After more than 40 years of government service without enriching himself at the public till like so many others, Van Til deserved a better fate.  Having lost practically all his savings in attorney’s fees and living expenses while out of work, and ineligible for Social Security while incarcerated, he is expected somehow to start paying restitution for the hours employees allegedly engaged in political activities.  I’ll have to send him my Postwar Steel Shavings that contains Katherine Hyndman’s diary.  Maybe it will inspire him and cheer him up some.

Two trainers were holding forth in IUN’s library/conference center lobby with comfort dogs.  All day students lined up to interact with them.  I recall the first time I saw someone with a comfort dog and to my surprise noticed that the person wasn’t blind.
 Donald Fagen of Steely Dan


The Friday before I arrived in Rancho Mirage, members of Steely Dan were staying at a nearby hotel – probably the Agua Caliente Casino Resort Spa - preparing to perform that night at the Coachella Festival in nearby Indio.  Donald Fagen wrote this journal account for Rolling Stone magazine:

              The address card on the desk mentions “Rancho Mirage.” But could that be the name of a town?  It sounds more like a brand of toaster over.  Weird.
              In the dark room, trying to wake up, I heard the strains of “It’s a Hard-Knock Life” [from the musical Annie] wafting in from outside.  I slid the curtain open; blinding sunshine.  Giant palm trees and white pavilions.  On a patch of well-mowed grass, a group of children were running and laughing and yelling, playing various games with multicolored balls, like croquet balls only bigger.  These games, one with wooden ramps, another that required goal posts, were entirely unfamiliar to me.  The scene had a dreamlike quality, and that Lewis Carroll poem came to mind:
              ‘Twas brillig, and the slithy toves
              Did gyre and gimble in the wabe
  These activities must be part of the hotel’s day-care service.

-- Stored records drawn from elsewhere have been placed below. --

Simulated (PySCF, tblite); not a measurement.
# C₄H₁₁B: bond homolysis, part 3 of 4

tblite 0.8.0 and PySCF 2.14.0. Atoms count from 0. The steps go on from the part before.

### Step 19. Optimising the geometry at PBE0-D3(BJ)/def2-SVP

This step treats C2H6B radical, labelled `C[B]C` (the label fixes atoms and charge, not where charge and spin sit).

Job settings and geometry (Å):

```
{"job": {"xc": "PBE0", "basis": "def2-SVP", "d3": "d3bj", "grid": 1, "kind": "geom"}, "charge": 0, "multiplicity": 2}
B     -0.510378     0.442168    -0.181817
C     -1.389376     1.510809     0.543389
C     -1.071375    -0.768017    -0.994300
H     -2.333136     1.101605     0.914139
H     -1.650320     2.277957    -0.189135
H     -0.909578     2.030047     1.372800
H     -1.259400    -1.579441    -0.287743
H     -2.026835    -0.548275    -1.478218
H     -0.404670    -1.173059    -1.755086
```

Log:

In a book about displaced Serbians after World War II Dorothy Mokry found a photo (above) of her mother Sofia Dragic and her brother George [wearing a Chetnik cap] at the Eboli refugee camp in Italy.  Dorothy’s family was originally supposed to go to Australia with other Serbian displaced persons, but she contracted pneumonia and nearly died.  Eventually St. Sava Serbian Orthodox Church in Gary sponsored the Dragic family, so they ended up in Indiana rather than Australia.

On the final night of bowling the Engineers edged out the Dingbats for fifteenth place.  The McCanns won’t be back next year, so I made it a point to chat with Bob and Shannon and convey how much they’ll be missed.  Shannon’s father, a longtime steelworker at Inland and member of Local 1010, trained women and minorities hired in the aftermath of the 1974 Consent Decrees.  Lots of mill workers lamented the new hiring guidelines, but Shannon’s dad realized that the safety of all of them depended on the newcomers being properly trained.  Like many “lifers,” his health was seriously impaired by his work environment, and he died shortly after retiring.
I started editing the student journals from Steve McShane’s class.  Sidney Algozine mentions attending a wake of someone who died much too young. Steve was able to convert the photos from tiffs to jpegs.